Helper Functions
================

We have written a few helper functions to aid in parallelizing the creation of one
or more of the sketches. The functions will spin up multiple independent workers, each
of which has its own sketch(s) to add its portion of the data to be processed. Once all
the data has been processed, then the individual sketches will be merged efficiently in
successive rounds of merging to achieve the final sketch for each type.

The main helper function, :code:`parallel_add`, can add the data to one or more of the
sketches at the same time. You just need to specify one or more of :code:`cms_args`,
:code:`hh_args`, or :code:`hll_args`, which provide the necessary parameters to
initialize the respective sketch(es). Simply leave one or two as the default
:code:`None` if you don't want that type of sketch.

The :code:`parallel_add` function takes a user-defined function,
:code:`process_q_item`. This function will take an item from the queue, process it as
desired, and then add the keys to the sketch(es). The function must take the following
arguments (q_item, \*sketches, \*\*kwargs) and return the number of records that were
processed. If you want to add to more than one sketch, then those must be listed in
alphabetical order since that is how :code:`parallel_add` will pass them.

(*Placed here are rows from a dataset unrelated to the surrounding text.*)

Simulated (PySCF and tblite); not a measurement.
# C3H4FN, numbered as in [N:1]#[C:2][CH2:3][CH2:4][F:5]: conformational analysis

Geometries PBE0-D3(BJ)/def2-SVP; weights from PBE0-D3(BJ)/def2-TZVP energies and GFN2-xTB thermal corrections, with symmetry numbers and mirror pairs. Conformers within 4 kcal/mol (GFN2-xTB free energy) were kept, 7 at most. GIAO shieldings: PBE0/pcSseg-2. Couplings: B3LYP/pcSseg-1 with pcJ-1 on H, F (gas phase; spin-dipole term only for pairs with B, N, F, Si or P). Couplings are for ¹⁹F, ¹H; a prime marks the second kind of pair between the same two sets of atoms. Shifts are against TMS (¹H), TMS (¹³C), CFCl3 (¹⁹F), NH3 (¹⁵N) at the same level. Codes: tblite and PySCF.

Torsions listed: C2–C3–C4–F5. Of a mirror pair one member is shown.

When using :code:`parallel_add`, the sketches are placed into shared memory to allow
the spawned processes to access the sketches during data processing. The subsequent
call to :code:`parallel_merge` also leverages the shared memory in order to combine the
parallel sketches into a single final sketch which is what gets returned.

Usage
-----

Let's assume that we have a bunch of text files in a directory. Each line in
a file represents a single record. Each line (record) will be split by white
space which will then be added to the sketches. Remember that only bytes can
be added to a sketch, hence the :code:`w.encode('utf-8')`.

::

    from collections import Counter
    import logging
    from pathlib import Path
    from sketchnu.helpers import parallel_add

    logging.basicConfig(
        level=logging.DEBUG,
        format="%(asctime)s %(name)s %(levelname)s: %(message)s",
        datefmt="%Y-%m-%d %H:%M:%S",
    )
    input_dir = Path('/path/to/text/files')
    files = input_dir.iterdir()

    # User defined function
    # Likely faster to combine keys across records to add to the sketches all together
    def process_q_item(filepath:str, cms, hh, hll, lowercase:bool=False) -> int:
        with open(filepath) as f:
            n_records = 0
            counter = Counter()
            for line in f:
                if lowercase:
                    words = line.strip().lower().split()
                else:
                    words = line.strip().split()
                counter.update([w.encode("utf-8") for w in words])
                n_records += 1
            cms.update(counter)
            hh.update(counter)
            hll.update(counter)
        return n_records
    
    cms_args = {"cms_type": "linear", "width": 2**20}
    hh_args = {"width": 50, "max_key_len": 16}
    hll_args = {"p": 16}

    cms, hh, hll = parallel_add(
        files,
        process_q_item,
        n_workers=4,
        cms_args=cms_args,
        hh_args=hh_args,
        hll_args=hll_args,
        lowercase=True,
    )

    # To see total number of elements added
    print(f'A total of {cms.n_added():,} elements have been added')
    # To see total number of records added
    print(f'{cms.n_records():,} records were processed')
    # To see how many times had "the" appears in the text
    print(f"'the' appears {cms['the'.encode('utf-8')]} times")
    # To see how many distinct words in all the data
    print(f"{hll.query():.1f} unique words")
    # To see the most common word
    print(f"{hh.query(1)} is the most commonly seen word")